While the confirmation of Sonia Sotomayor as the first Hispanic associate justice of the supreme court is a laudable achievement in light of our history, the fact that the media and the nation are making such a big deal about it means that we still have a ways to go in terms of how we think about race.
It is said that in thirty or forty more years, everyone will be part of a minority, but until then, it’s interesting to note that when ethnic labels are used to describe people, it’s usually in relation to groups from which the labelers wish to remain distinct.
When was the last time you heard the term, “English-American,” or “Dutch-American?” I don’t know if Chief Justice Rehnquist was the first American of Scandinavian extraction to hold his position, but I can’t recall anybody bringing it up at the time.
The very term “Hispanic,” a Nixon-era moniker, was concocted so that government could isolate a certain group from the rest of us for separate treatment.

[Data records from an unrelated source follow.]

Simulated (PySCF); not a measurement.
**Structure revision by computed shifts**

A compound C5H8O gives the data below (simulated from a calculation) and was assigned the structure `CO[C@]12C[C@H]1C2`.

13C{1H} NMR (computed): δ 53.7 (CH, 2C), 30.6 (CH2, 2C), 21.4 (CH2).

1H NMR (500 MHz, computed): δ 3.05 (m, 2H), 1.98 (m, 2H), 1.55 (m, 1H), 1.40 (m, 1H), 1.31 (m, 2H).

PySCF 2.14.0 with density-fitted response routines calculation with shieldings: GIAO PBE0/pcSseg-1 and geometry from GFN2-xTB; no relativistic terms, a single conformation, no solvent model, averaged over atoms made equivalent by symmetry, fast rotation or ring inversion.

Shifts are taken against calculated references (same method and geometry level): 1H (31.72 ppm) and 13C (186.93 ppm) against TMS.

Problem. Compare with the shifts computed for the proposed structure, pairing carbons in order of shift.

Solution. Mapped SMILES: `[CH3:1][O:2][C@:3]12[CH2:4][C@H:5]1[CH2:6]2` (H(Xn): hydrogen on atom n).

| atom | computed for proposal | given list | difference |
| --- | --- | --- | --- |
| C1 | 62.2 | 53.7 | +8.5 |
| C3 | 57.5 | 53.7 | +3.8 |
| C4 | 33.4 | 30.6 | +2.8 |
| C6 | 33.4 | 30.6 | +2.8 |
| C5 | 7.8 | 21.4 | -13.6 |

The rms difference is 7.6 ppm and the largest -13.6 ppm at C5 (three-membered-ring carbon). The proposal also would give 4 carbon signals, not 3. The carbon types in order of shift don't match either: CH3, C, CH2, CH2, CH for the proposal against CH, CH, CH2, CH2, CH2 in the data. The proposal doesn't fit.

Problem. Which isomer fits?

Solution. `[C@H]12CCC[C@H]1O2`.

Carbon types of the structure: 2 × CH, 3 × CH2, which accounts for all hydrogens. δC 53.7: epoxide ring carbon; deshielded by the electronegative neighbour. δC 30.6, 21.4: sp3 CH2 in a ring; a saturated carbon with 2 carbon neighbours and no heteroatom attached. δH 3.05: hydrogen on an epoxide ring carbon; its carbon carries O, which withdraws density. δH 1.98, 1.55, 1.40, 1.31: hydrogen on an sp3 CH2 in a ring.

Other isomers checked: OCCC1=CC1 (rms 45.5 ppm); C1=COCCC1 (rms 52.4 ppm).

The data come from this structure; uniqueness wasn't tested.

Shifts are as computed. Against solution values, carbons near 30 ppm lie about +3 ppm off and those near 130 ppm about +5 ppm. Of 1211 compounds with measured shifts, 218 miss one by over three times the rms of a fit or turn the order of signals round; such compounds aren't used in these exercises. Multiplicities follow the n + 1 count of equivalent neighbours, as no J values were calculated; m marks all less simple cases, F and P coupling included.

Such a label—whether for good or ill--entrenches racist thinking within all groups. Moreover, it’s inaccurate. A Puerto Rican has about as much in common with a Peruvian as my grandmother—a Polish immigrant--had with the descendents of the Mayflower pilgrims. Nevertheless, various groups would label them Hispanic and Anglo, respectively, in a misbegotten attempt to categorize them according to ethnic origin.
If we can’t get it right, why not just drop it altogether? Would that it were that simple.